Hey guys, i have the following problem.
I’m trying to address multiple textures through a 1D layered texture. The developer guide said that in order to use this kind of textures we need to use cudaMalloc3DArray, which i did. The problem is that somehow the layers are not returning the expected values, only the first two or tree are. As the 1D arrays are on the device i need to copy them to a cudaArray, which i suspect is not being well done.
The snippet code is:
// K is the number of layers
// width is the width of layers (number of elemets)

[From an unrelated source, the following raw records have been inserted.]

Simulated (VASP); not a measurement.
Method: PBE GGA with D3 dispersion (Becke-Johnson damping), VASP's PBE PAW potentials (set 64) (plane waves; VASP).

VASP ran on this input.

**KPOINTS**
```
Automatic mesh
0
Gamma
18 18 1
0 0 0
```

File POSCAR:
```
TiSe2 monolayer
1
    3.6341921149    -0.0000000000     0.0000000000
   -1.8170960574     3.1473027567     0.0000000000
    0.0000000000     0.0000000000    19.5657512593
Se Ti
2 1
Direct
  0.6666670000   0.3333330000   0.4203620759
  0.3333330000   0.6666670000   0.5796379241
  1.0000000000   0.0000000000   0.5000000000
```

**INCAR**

ShowError( cudaMalloc( (void **) &R_d, sizeof(float) * width * K ) );
ShowError( cudaMalloc3DArray(&R_d_copy, &channelDesc, make_cudaExtent(width, 0, K), cudaArrayLayered));
cudaMemcpy3DParms myparms = {0};
myparms.srcPtr = make_cudaPitchedPtr(R_d, width, width, 0);
myparms.dstArray = R_d_copy;
myparms.extent = make_cudaExtent(width, 0, K);
myparms.kind = cudaMemcpyDeviceToDevice;
ShowError( cudaMemcpy3D( &myparms));
// Bind to the texture...
ProjData.normalized = false;
ProjData.filterMode = cudaFilterModeLinear;
ProjData.addressMode[0] = cudaAddressModeWrap;
ShowError(cudaBindTextureToArray( ProjData, R_d_copy, channelDesc));
the code for the texture and how the kernel is accessing it:
texture<float, cudaTextureType1DLayered, cudaReadModeElementType> ProjData;
__global__ void CSSkernel(double Xp ,int NumProjs, int ProjWidth, int imgRows, int imgCols, float *Img)
{
int X = blockIdx.x * blockDim.x + threadIdx.x;
int Y = blockIdx.y * blockDim.y + threadIdx.y;
int i = 0, k = 0;
float rad = 0;
float t = 0;
float ImgVal = 0;
float RowsDivBy2 = (float)(imgRows)/ 2;
float ColsDivBy2 = (float)(imgCols)/ 2;
for(i = 0; i < NumProjs; i++)
{
rad = (float)(thetha_d[i] * pi / 180);
t = ( ((float)X - ColsDivBy2)*cos(rad) - ((float)Y - RowsDivBy2 )*sin(rad)) + Xp - 1;
ImgVal += (float)tex1DLayered(ProjData,t,i);
}
if((Y < imgRows && X < imgCols)){ Img[X*imgRows + Y] = (float)((pi/(float)NumProjs)*ImgVal); }
}
So i’m asking if anyone can see the problem!
Thanks in advance
Bruno Faria.